Unfortunately, the issuance of a patent simply does not guarantee that the underlying innovation is of any kind of foundational importance, or that the patent and claims are written in ways that suggest the patented innovation is valuable. Sure, patents are statutorily presumed to be valid, but the Patent Trial and Appeal Board (PTAB) of the United States Patent and Trademark Office (USPTO) does not presume patents to be valid during post grant proceedings, so if you have a commercially viable patent that is being infringed you simply cannot assume it will be presumed to be valid despite what the statute says.
For the time being at least this means that patent owners must go farther than ever before to ensure that the rights they are obtaining are going to be able to stand up to challenge, both challenges in the federal district court that afford the patent owner property right protections (and where patents will be presumed valid) and challenges at the PTAB that are one-sided against the patent owner and considered to be fundamentally unfair by many (and where patents will not be presumed to be valid).
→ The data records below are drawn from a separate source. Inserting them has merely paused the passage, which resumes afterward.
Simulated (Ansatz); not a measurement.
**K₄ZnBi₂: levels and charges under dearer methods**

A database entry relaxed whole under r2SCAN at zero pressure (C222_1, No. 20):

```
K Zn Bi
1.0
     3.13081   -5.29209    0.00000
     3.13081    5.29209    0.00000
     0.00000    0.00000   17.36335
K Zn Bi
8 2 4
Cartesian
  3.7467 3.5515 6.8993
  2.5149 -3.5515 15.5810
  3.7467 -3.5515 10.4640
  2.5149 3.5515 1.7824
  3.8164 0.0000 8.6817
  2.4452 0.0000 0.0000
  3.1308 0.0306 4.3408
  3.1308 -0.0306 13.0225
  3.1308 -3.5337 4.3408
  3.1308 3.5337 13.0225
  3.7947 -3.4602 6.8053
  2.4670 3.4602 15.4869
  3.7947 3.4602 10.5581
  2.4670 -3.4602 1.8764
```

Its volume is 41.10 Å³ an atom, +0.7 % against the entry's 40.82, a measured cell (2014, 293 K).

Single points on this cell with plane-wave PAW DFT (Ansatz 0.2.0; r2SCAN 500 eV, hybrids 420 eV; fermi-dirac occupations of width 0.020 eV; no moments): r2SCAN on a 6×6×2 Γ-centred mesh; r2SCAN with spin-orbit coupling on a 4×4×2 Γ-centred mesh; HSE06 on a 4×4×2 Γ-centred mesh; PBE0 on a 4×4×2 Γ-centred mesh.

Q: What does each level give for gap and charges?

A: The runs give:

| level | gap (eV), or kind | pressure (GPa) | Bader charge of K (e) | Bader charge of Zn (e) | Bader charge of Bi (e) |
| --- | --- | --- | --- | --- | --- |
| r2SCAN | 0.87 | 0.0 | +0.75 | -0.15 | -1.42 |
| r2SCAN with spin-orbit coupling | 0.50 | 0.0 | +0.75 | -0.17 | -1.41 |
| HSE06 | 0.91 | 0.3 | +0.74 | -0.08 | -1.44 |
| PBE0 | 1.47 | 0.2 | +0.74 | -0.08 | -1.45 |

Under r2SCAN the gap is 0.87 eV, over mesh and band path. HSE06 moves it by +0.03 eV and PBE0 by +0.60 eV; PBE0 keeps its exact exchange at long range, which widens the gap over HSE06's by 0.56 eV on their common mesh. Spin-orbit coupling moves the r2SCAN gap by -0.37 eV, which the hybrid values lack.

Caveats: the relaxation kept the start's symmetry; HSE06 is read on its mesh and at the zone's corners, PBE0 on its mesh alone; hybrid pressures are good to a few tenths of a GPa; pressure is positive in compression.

Anyone who reads press releases or financial news can attest to the fact that companies, both big and small, repeatedly talk of developing a patent strategy for the twenty-first century that will enable them to compete in the global market place and take advantage of existing synergies and ongoing alliances in a manner that will create shareholder value and bring new technologies to market.
What does that even mean? Truthfully, this seems to be code for “we don’t really have a clue but want to make it sound like we know what we are doing.” This kind of PR patent strategy, which does not seem to appreciate the divergent treatment patents will face depending upon the venue of use, is doomed to fail.
Perhaps patents as a PR strategy is the best many companies can do because the very nature of preparing a patent strategy is something that requires both understanding of the patent laws, a healthy understanding of the business realities of evolving technologies and a sophisticated understanding of the core technology at issue and available business opportunities. In order to plot a course calculated to succeed company leaders need to be cognizant of the actual business realities facing the company, not the talking points of lobbyists or those who write SEC filings or those who get paid to write press releases. Indeed, a comprehensive understanding of your own research and development, as well as where the industry is heading and what market opportunities are available today and will likely be available tomorrow and next year and three years from now, is crucial when attempting to create the patent strategy that has any chance of succeeding.
Getting whatever you can sneak by a patent examiner probably never was a wise strategy, although it is true that there was a time in the industry when patents were viewed as a numbers game. Once upon a time the patent business viewed patent acquisition, whether by organic growth or outside purchase, as little more than the corporate version of global thermonuclear war. If you want to succeed, the thinking went, you needed to have more warheads than your enemies. The same was true in the patent world. If you wanted to succeed in the rough and tumble high-tech world you needed to have a bigger patent portfolio than your competitors. At times – many times – the quality of those patent assets were at best secondary if not completely irrelevant.
It is a bit of an exaggeration to say that the size of your patent portfolio is completely irrelevant, but today it is worse than useless to have a portfolio full of patents that are low quality. Not only is there a growing cost associated with obtaining patents in the first place, but there is also a growing cost of keeping patents alive. The seldom told story in the popular press is that many patents do not enjoy the full patent term they are otherwise capable of having because to enjoy the full patent term three separate and increasing maintenance fee payments must be made to keep the patent alive for its full term. For example, maintenance fees are due at 3.5, 7.5 and 11.5 years after a patent has issued. For a large entity these fees are $1,600 for the first maintenance fee payment, $3,600 for the second, and $7,400 for the third.
If you are an entity that acquires many hundreds or thousands of patents a year you simply cannot afford the financial burden of keeping low quality assets alive that have no chance of being used either defensively, offensively, or as part of a licensing business model. If you get patent claims that won’t stand the test of time all you are doing is wasting money paying for the issuance of meaningless rights, and then wasting more money to maintain a patent that is nothing more than a dead weight on a patent portfolio. If you are getting and maintaining a patent portfolio full of dead weight patents that have no value or that are likely invalid you are doomed to fail!
This reality, however inconvenient, drives a tangible need for business professionals in high-tech companies to become more knowledgeable about patent law and patent practice than ever before. Without knowing and understanding the rapidly evolving patent landscape it is impossible for proper business decisions to be made, financial resources will be wasted and opportunities missed.
Business professionals, and patent professionals charged with managing outside patent prosecution firms, must become more proactive in order to ensure that a proper foundation for patent rights is being laid and the rights being obtained are not unnecessarily encumbered by careless drafting. It also means that at times hard decisions will need to be made about the continued viability of a patent application, and perhaps filing that next Request for Continued Examination (RCE) doesn’t make a lot of sense. If a patent application is that important you may need to actually file an appeal. Spending good money after bad in a foolish attempt to convince a patent examiner that has made up his or her mind is just as budget reckless as maintaining low quality patents.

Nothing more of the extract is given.